I write this morning from the warm confines of the KLM Elite lounge at Birmingham Intl airport. Perhaps the only perk of spending so much time traveling is that, every once in a while, the airlines throw you a tiny little biscuit, such as being able to use the posh lounge for free…. It’s actually a bit grim in here, but at least I’m not with the general public.. :)
Of course my presence here indicates that I’m en route to America. Although the blog does not entirely reflect this, my main project this week has been trying to become a cellist again in time for a recital on Friday. I recorded a good chunk of the program yesterday and was fairly encouraged- although the fireworks (Guy Fawkes Night has been expanded to Murder, Mayhem, Vandalism and Pointless Explosions Month) outside made an interesting backing track to the slow movement of the Rachmaninoff sonata. My back has more or less stopped hurting, unless I lean or sit wrong, when it flares up full blast. I feel like if I can get through a flight and two hard days practice without making the back mad, I can pull this thing off….
On the ride up this morning from Cardiff to Birmingham, I tried to be a good boy scout and listen to all my Rach recordings. More and more, when I listen outside the box to certain cello discs that are not on my list of favorite players, I’m brought back, in a somewhat bad way, to memories of music school, and the strange subcultures that are American instrumental studios.

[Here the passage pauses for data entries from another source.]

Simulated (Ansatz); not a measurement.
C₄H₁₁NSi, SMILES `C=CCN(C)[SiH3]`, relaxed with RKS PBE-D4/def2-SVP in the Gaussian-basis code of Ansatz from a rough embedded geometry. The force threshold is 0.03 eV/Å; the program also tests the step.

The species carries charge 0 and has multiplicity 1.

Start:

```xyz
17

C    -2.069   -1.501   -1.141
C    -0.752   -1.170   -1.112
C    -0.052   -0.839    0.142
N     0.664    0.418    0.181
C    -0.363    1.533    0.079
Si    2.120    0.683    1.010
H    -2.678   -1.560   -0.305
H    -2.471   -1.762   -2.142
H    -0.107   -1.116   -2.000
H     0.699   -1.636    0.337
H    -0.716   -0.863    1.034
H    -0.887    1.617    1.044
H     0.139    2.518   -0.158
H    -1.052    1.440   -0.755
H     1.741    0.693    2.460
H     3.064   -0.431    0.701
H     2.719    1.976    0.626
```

In a few of the performances, I found annoying evidence of what I’ve come to think of as “secret handshake” performance. A “secret handshake performance” is one that is held by some to be work of genius, but for reasons you would only know if you knew the secret handshake. Perhaps some of you will remember the experience of preparing a piece for a lesson or a class only to be told you were doing everything completely wrong. The basis for this, as well as the reasoning for what was therefore “right” always seemed something you only knew if you knew the secret handshake (or owned the great man’s recording).
You see, in this mindset, any fool can buy the music and study the score and practice the part. If that were all there were to it, anyone could play music, and we wouldn’t need the genius teacher.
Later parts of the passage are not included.